I have a problem with the double integration on a sphere. The .nb file created with the older Mathematica version produces the result of the integration while the .nb file creted with Mathematica 10.0 just produces the representation of the double integral, but actually does not integrate it. The integration limits are defined, see the attached image. Please Help !
the problem was with the MattrixForm; I removed it and things start to Work ;-)
It seems that // MatrixForm turns the data into some other format than multidimensional array, however in Mathematica help page the MatrixForm is defined as: MatrixForm acts as a "wrapper", which affects printing, but not evaluation.
Thank you for the assistance !
thank you for the fast feedback!
I tried Your both suggestions:
-- inserted rational numbers--> did not work;
-- lowered the order of the integration --> did not work
I tried to integrate separately odf[theta1, phi1] and this works good. Actually the problem is with the integration of the 4th order tensor; it does not substitute the values for the arguments.
I am wondering I have the .nb file which is created with the older Mathematica version and it produces all the results having run on Mathematica 10.0.

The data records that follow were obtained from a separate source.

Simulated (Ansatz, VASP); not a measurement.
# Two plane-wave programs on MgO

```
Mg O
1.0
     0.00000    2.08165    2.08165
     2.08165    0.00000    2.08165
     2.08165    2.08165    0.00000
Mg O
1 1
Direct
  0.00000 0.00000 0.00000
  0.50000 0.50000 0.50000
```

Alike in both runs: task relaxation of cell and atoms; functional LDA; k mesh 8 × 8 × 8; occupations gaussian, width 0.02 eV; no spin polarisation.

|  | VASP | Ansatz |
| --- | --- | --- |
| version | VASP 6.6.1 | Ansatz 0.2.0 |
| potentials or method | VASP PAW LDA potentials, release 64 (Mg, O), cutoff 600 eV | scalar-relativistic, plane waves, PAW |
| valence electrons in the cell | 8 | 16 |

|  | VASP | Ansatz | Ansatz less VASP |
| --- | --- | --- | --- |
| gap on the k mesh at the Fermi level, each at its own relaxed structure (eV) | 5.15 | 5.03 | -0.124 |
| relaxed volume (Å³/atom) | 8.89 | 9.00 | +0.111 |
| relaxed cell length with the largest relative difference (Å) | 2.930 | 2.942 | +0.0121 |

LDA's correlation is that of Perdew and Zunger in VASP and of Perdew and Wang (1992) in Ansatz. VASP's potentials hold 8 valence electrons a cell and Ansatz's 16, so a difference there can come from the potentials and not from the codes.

The both files are attached to this e-mail.
File created with Mathematica 10.0: elastmat_rot.nb
File created with the older Mathematica version: 1matrix-rotation-2a.nb
It's hard to debug a picture. Can you attach a clean notebook with just the code that needs to be debugged?
It's possible that Integrate doesn't know how to solve the integral. Does the order of integration matter in this case? If not, try switching the order of integration. You might also try replacing the floating point values in the integrand (like 0.3333333) with rational values (like 1/3).
It looks like your integral has a matrix in it? Make sure that the integrand is a vector. I see you are also using MattrixForm or some special formatting funcitons. Try removing these.
One thing I do is try to find the smallest integrand which reproduces the problem. That is, I strip away parts of the integrand until I get the smallest integrand that won't integrate. This helps me understand what in particular is difficult about the integral.
Have you tried numerically solving the integral with NSolve?